Yankee Doodle

Jimmy P. Morgan

I was surprised to discover that my local library’s two copies of Kurt Vonnegut’s 1969 Slaughterhouse-Five were checked out and that I would have to wait my turn at it. I then realized that there are others like myself who are fascinated at the fifty-year anniversary of just about anything.

Captivated by this particular half-century mark, i.e., the publication of an anti-war book during America’s peak involvement in Vietnam written by an eyewitness to the Allied firebombing of Dresden, Germany during World War II, I now proudly own all of Vonnegut’s novels written from 1950 to 1997.

Taken captive in the waning months of the war, Vonnegut was held as a POW in what had literally been a slaughterhouse in Dresden. His captors were young boys and old men wearing soldier uniforms. Following the raids, Vonnegut and his fellow prisoners helped gather and dispose of the remains of tens of thousands of German civilians. This experience, more than anything, explains how Kurt Vonnegut became Kurt Vonnegut. In the pages of Slaughterhouse-Five, then, we have, not only the real horrors of Dresden but, the near-maniacal wonderings of one of its survivors.

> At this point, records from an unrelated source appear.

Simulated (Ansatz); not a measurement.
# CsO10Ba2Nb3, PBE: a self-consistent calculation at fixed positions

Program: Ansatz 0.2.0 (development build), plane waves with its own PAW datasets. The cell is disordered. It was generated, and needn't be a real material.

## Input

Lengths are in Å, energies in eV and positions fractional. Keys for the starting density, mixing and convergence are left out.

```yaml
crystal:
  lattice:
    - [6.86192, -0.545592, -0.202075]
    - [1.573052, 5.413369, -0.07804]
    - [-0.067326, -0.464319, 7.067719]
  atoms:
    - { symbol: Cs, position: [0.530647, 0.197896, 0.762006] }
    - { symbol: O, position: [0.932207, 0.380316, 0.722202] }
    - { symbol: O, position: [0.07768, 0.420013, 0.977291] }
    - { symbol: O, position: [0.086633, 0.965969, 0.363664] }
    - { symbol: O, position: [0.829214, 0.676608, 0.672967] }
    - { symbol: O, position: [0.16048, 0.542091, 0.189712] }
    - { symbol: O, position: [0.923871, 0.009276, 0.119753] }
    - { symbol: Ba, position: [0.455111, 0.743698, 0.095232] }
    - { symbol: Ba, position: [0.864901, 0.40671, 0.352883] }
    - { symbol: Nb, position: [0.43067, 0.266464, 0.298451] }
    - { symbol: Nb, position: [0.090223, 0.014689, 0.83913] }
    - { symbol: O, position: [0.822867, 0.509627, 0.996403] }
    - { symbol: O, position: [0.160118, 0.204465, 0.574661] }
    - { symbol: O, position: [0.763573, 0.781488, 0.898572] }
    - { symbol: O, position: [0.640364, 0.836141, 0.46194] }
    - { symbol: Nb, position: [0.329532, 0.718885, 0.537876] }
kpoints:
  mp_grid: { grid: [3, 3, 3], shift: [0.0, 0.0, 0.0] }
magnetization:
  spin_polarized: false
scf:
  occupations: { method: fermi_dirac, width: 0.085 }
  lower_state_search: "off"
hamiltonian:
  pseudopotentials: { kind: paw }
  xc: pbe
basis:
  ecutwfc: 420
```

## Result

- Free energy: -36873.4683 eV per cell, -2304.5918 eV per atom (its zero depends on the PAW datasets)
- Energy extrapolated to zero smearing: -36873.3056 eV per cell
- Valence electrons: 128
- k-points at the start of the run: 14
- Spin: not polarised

While awaiting the arrival of my new Vonnegut collection, I finished Rick Atkinson’s The British Are Coming: The War for America, Lexington to Princeton, 1775-1777 which is the first of an intended three-volume treatise on the American Revolution. Having spent many years instructing eighth graders on the subject, I was taken with the great nuance that emerges when an historian tackles a seemingly familiar topic.

Occasionally, historians acquire more of the documents that inform the record. Indeed, Atkinson tapped into some recently released papers of King George III and then went on to dispel the generally accepted notion of the king as the bumbling idiot who lost the British Empire’s greatest prize. Atkinson’s “George” is actually a much beloved figure who had great support while he waged war on some of his own people; a subject perhaps on the minds of many Americans today.

Atkinson’s most significant contribution is his reexamination of the existing record to uncover the doubts and insecurities experienced by those we rarely associate with doubt and insecurity. The fresh message is that Americans have often been as socially and politically divided as we are today. With a handful of committed Loyalists on one side and a radical group of Patriots on the other, many Americans of the 1770s found their allegiances determined more by the proximity of one army over the other rather than grand ideas involving taxation and representation.

Today, with no roving armies to contend with, Americans seem relatively free to openly criticize those who wage war on our behalf. Of course, this freedom of critical expression is shaped by those at the top. For instance, I see it as no coincidence that President Eisenhower’s 1961 farewell address, warning of the dangers of a recently established “military-industrial complex,” was followed directly by the most profoundly protested war in American history. It is also no coincidence that Eisenhower’s address and then the war itself were broadcast directly into America’s living rooms. Much of the disgust Americans expressed in the 1960s was the product of a more personal exposure, largely through television, to war itself.

In a similar vein, The British Are Coming indirectly challenges our collective take on the American Revolution; previously shaped by patriotic celebrations of an enlightened age when oppressed underdogs, armed with the noble sentiments of human liberty and equality, overcame a superior force through grit, determination, and great suffering endured on the battlefield and while hunkered down through long, desperate winters. During these celebrations, the brutality of war itself is almost an afterthought.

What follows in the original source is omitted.